This post shows how to fine-tune a Flan-T5-Base model for the SAMSum dataset (summary of conversations in English) using Vertex AI. In particular, you will use Vertex AI Training with a 1xA100 GPU (40 GB HBM) for fine-tuning, and Vertex AI Prediction for online predictions.

The dataset: SAMSum

The SAMSum dataset contains about 16k messenger-like conversations with summaries. Conversations were created and written down by linguists fluent in English. This use case is similar for example to the conversation summaries feature available in Google Chat.

The model: Flan-T5 Base

Flan-T5 is a variant that outperforms T5 on a large variety of tasks. It is multilingual and uses instruction fine-tuning that, in general, improves the performance and usability of pretrained language models, particularly T5.

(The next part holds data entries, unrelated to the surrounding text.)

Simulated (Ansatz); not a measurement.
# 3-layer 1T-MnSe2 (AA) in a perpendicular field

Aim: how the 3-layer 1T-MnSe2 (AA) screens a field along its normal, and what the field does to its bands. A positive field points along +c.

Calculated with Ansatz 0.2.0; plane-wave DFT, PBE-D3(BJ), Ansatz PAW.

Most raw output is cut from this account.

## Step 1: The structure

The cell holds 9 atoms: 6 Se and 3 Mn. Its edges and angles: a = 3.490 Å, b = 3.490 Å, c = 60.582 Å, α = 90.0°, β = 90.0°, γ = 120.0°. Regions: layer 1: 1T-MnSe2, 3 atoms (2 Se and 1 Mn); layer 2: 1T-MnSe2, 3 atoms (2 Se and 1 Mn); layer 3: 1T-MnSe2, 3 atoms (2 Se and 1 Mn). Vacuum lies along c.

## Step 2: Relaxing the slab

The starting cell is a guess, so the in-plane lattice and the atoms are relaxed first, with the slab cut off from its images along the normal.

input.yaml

Flan-T5 has public checkpoints for different sizes. This code sample will use the google/flan-t5-base version.

Fine-tuning

Using libraries from Hugging Face, you will fine-tune a Flan-T5-Base model on the SAMSum dataset for English conversations. You will use the google/flan-t5-base, that will be fine-tuned and moved to Vertex AI Model registry.

The model is fine-tuned on Vertex AI with a 1xA100 NVIDIA GPU (40 GB HBM). The code launches a Training pipeline, a type of Vertex AI job, which executes the following three steps sequentially: create a Vertex AI Managed Dataset (not created here because it ‘s downloaded from Hugging Face), run the workload in Vertex AI Training (fine-tuning in our case), and upload the model to Vertex AI Model Registry.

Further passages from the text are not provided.